A stronger, more punitive bill passed earlier by the House would declare undocumented workers felons and speed their return to their homeland.

Emotions run high on both sides of the immigration debate and it is not yet clear whether the House and Senate can reach a compromise acceptable to both chambers.

National opinion polls show that while African-Americans are generally supportive of undocumented workers, they worry about the possibility of losing jobs.

Recent data from the Department of Labor shows that despite the creation of 138,000 new jobs in April, the overall Black unemployment rate is 9.4 percent, well above the national unemployment rate of 4.7 percent.
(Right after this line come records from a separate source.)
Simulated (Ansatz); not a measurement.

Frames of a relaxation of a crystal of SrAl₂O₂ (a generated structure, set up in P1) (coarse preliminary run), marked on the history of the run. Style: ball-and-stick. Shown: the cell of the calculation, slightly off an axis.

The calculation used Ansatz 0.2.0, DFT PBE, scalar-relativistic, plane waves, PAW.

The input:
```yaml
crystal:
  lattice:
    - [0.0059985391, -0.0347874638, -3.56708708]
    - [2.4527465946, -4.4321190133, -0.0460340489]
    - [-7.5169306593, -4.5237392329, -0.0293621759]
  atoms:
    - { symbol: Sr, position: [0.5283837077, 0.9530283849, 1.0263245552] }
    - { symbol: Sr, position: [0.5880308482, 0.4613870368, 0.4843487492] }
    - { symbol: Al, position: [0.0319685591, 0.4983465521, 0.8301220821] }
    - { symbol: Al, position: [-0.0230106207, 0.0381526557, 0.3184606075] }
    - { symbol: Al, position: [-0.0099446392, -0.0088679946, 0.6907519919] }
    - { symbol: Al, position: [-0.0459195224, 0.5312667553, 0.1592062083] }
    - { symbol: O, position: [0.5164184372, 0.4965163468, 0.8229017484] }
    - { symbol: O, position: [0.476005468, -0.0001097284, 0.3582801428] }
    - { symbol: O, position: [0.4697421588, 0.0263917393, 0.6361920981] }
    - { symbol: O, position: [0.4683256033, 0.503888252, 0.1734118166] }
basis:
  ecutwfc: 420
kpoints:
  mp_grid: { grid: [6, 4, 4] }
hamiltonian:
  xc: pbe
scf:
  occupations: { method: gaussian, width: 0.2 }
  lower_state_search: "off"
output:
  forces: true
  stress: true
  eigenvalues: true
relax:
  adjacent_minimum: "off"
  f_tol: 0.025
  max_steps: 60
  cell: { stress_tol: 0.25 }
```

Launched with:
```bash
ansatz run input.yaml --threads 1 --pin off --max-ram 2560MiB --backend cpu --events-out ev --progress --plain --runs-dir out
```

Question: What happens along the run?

One newly-created group, Choose Black America, believes that unlawful immigration can exacerbate that gap.

“This is not an argument with Hispanics. I don't care who it is. If you have 12 million anybodies coming in, it's going to come out of my pocket,” says a member of the group, Kevin Fobbs, president of the Nation Urban Policy Action Council in Detroit.

“It's not a radical idea to stand up for protecting your children or protecting your community,” he said.

“It's not being racist. It's not being politically incorrect. It's being American.”

Although Fobbs views illegal immigrants as taking from the federal treasury and not giving anything back, the Urban Institute released a study that found the opposite.

In addition to undocumented workers paying sales tax for items they purchase, the Social Security Administration estimates that three-fourths of undocumented workers pay payroll taxes and contribute $6 to $7 billion into a Social Security system they are barred from enjoying.

Bernard Anderson, an economist and professor at the Wharton School of the University of Pennsylvania, said blaming the high Black unemployment on immigrant workers is unfair.

“Their (immigrant) presence in the American labor market has not had a major detrimental effect on the wages and employment of African-American workers,” Anderson said.

According to Anderson, there isn't any statistical evidence to back up the talk of immigrants “stealing” jobs from Blacks.

“Most of it is based on observation and anecdotes. It's not based on systematic research,” he said.

“Either Black workers have left the labor market altogether or Black workers have moved on to other jobs that pay more or pay the same.”

A 2004 study by George J. Borjas, a Harvard University professor of Economics and Social Policy, presents a contrary picture.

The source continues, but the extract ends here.